‘You never see the beauty and the good things that come from Muslim women.”
When was Halima Aden was born in a Kenyan refugee camp 19 years ago, no one thought she’d have a chance to be Miss Minnesota USA. But when she was six, her parents emigrated to the United States and found a new home in a Somali-American immigrant community in Minnesota. Now, Aden is proudly representing both sides of her heritage as the first Somali-American to ever compete in the Miss Minnesota USA pageant.

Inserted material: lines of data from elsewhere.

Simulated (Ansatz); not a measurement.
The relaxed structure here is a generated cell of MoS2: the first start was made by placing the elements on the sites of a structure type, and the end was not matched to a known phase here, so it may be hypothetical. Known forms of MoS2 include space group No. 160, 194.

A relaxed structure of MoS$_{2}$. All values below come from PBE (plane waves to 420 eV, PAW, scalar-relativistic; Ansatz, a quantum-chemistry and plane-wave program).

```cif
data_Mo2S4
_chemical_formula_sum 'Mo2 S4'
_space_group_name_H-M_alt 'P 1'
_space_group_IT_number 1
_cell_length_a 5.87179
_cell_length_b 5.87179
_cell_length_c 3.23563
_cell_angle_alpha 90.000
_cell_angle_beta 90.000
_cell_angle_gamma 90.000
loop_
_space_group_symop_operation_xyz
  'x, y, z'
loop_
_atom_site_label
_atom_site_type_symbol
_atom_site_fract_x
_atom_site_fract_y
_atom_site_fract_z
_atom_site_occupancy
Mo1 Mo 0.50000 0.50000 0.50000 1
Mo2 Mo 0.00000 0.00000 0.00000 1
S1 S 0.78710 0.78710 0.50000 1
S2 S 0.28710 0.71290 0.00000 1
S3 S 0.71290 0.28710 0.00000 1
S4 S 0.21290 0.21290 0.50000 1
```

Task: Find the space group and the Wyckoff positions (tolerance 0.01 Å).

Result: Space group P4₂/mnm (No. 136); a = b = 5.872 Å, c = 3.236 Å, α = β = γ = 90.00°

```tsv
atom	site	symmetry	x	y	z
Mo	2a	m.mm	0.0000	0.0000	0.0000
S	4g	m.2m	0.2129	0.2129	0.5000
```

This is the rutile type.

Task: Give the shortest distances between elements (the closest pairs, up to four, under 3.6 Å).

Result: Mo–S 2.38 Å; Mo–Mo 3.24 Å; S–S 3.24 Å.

Aden decided to compete in the pageant after realizing that her thriving Muslim community wasn’t being represented. “I could have sat there and I could have waited for a long time to see somebody who was dressed like me or looks like me, but I noticed that’s just not happening,” Aden said. “Not seeing women that look like you in media, in general, and especially in beauty competitions, sends the message that you’re not beautiful or you have to change the way you look to be considered beautiful,” Aden said. “And that’s not true.”
To Aden, competing in the pageant is all about expressing her authentic self which means staying true to her spiritual beliefs. That’s why she asked pageant organizers for permission to wear a burkini in the swimsuit competition and they obliged. Aden also sees the pageant as an opportunity to show a side to Muslim women that few Americans see.“ As long as I could remember, the media portrays Muslim women as oppressed and in a very negative light,” she said. “But you never see the beauty and the good things that come from Muslim women.”